Seasoned Toronto-goers know the phenomenon well: the festival is ideally placed to kick off the Oscar race, so Guest's paltry satire couldn't have found a more receptive audience. 'At this stage, anyone's a contender who wants to be,' admitted a fest programmer – though the critical derision afforded to such aspirants as Ridley Scott's bucolic 'A Good Year' and Steve Zaillian's turgid and old fashioned 'All the King's Men' may well have curtailed their respective marketing budgets.
Anyone looking for this year's Best Actor might start with 'Infamous', a virtually identical take on the writing of 'In Cold Blood' to last year's 'Capote'. Brit actor Toby Jones is excellent mincing in Philip Seymour Hoffman's footsteps, but the film itself is sadly doomed to inspire unfavourable comparisons. There is some thought that Forest Whitaker might get a nod for his impressive portrait of a scarily avuncular Idi Amin in Kevin Macdonald's 'The Last King of Scotland', but for better or worse it's James McAvoy's film: he plays the Scottish doctor who finds himself elevated to the position of Amin's personal physician. Derek Luke, meanwhile, is heart-rending in Philip Noyce's apartheid thriller 'Catch A Fire', written by Shawn Slovo, though both these rather gruelling dramas qualify as a tough sell.
My own award for Best Actor would have to go to Sacha Baron Cohen for 'Borat' – quite the ballsiest performance of the year in a movie which lived up to the legendary status of its Cannes sneak preview, even surviving the fiasco of a midnight screening which broke down 15 minutes into the show. The projector proved beyond repair and Borat himself ascended the stage to blame the Jews.
Then there's Todd Field's probing, sardonic 'Little Children', based on a novel by Tom Perrotta ('Election'), and starring Kate Winslet as a suburban mom in romantic revolt against her comfortable drudgery (Patrick Wilson is the Mr Mom who wows her). With its cod-Kubrick-ian vision of the human animal in thrall to sexual desire, this arguably reactionary picture transcended its familiar 'Desperate Housewives' scenario and looked to be the meatiest Hollywood movie on display.
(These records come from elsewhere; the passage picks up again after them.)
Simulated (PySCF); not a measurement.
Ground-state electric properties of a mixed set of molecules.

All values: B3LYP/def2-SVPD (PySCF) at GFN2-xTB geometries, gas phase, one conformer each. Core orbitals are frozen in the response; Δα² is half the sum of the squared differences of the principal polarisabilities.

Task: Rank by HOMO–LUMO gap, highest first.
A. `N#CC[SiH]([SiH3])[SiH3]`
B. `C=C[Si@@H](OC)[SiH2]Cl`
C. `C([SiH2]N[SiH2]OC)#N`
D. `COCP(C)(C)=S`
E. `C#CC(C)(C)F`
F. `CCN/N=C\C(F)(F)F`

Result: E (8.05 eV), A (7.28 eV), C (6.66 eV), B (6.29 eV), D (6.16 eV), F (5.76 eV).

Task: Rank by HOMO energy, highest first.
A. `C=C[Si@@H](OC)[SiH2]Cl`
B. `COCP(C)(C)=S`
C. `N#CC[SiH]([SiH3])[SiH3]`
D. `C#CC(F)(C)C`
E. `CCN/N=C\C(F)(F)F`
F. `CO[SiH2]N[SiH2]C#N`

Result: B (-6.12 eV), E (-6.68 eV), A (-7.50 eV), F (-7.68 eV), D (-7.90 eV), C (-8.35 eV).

Beyond the Oscar suck which seems to dominate the conversation here, Toronto offers North American audiences their first taste of this year's Cannes crop and considerable overlap with Venice. Jia Zhangke's Golden Lion winner 'Still Life' was a late addition and, like 'The World', it finds an extraordinarily resonant topographical metaphor – this time in the rubble of the crumbling landscape on the shores of the Three Gorges dam.
In fact the most adventurous filmmaking all seemed to come out of Asia, most notably Apichatpong Weerasethakul's 'Syndromes and A Century' and Tsai Ming-Liang's 'I Don't Want to Sleep Alone', both part of the Mozart anniversary series New Crowned Hope. Look out too for Hong Sangsoo's 'Woman on the Beach', a beautifully observed, very simple film about the fraught and frustrating dance between men and women.
Most memorable night? Has to be the world premiere of Guy Maddin's delirious silent, 'Brand on the Brain', complete with a live orchestra, a narrator, three lab-coated foley artists to supply the sound effects, and even (allegedly) a castrato for two song sequences. The flick itself is a typically cavalier slice of naked angst masquerading as camp, and has to be seen (and heard) to be believed. Surely this is the sort of night film festivals were invented for?